A Week in the Life . . .
What would it look like if we were somehow granted the opportunity to peek into the daily life of a person who is practicing self-love–successfully acting as his/her own best friend? At the risk of repetition, the study of a person engaged in self-love would reveal a person claiming the time and resources to live within the guidelines of my balanced life parameters: physical, mental, emotional, spiritual, and social needs. The topic of six consecutive posts in this blog, beginning with “McTherapy” back in October.
Let’s make a comparison between the list of “Best Friend” qualities (in black ink) and the areas of self-care involved in a balanced life (in blue ink). But remember, this time, we are working under the assumption that the best friend is within. We are functioning as our own best friend.
- Shares similar interests–We open our hearts, mind, and calendar to activities that we truly love, feed our soul. What did you do as a child where you completely lost track of time? We never grow out of the need to do what we love. Enjoy!
- Listens–We tune in to our inner voice as intently as a dear friend would attend to every detail of a long story we tell him/her. We will hear messages regarding our road to balance needs.
- Trustworthy confidant–There is no better pathway to trust than to feel assured that we are taking care of our bodies, minds, and spirits.
- Honest–Just as we require honesty from a best friend, an honest look inward is a cornerstone of a balanced life.
- Encourages during difficult times, as well as those of success and prosperity–Accepting our trials and successes feeds mental and emotional health.
- Dreams with me–pushes me toward my dreams–Our dreams may fall within any or all of the five balanced life areas and often we need only allowance or sometimes a nudge to fulfill.
- Calls me on my sh@#–Mental, Emotional, and Spiritual health may originate with an honest chat in the mirror. Sometimes we need only say, “Really? You going here again?”

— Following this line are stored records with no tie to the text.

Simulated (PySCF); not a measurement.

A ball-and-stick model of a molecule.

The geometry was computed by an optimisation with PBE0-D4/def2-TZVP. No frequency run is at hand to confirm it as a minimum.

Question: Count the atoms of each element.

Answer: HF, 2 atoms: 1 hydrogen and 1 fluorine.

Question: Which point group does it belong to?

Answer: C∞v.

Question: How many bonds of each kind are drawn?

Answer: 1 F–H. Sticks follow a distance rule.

- Fun–laughs with me–When we take ourselves too seriously, forgetting to laugh with, and at ourselves, we become seriously out of balance!
Truly, acting as our own best friend may depend upon taking steps toward living a balanced life. At times we require only baby steps, at others, huge leaps. We plan and adjust, according to the demands of life. We don’t require perfection–let ourselves off the hook sometimes, forgive. Mostly, we encourage and talk kindly, just as we would expect from a best friend.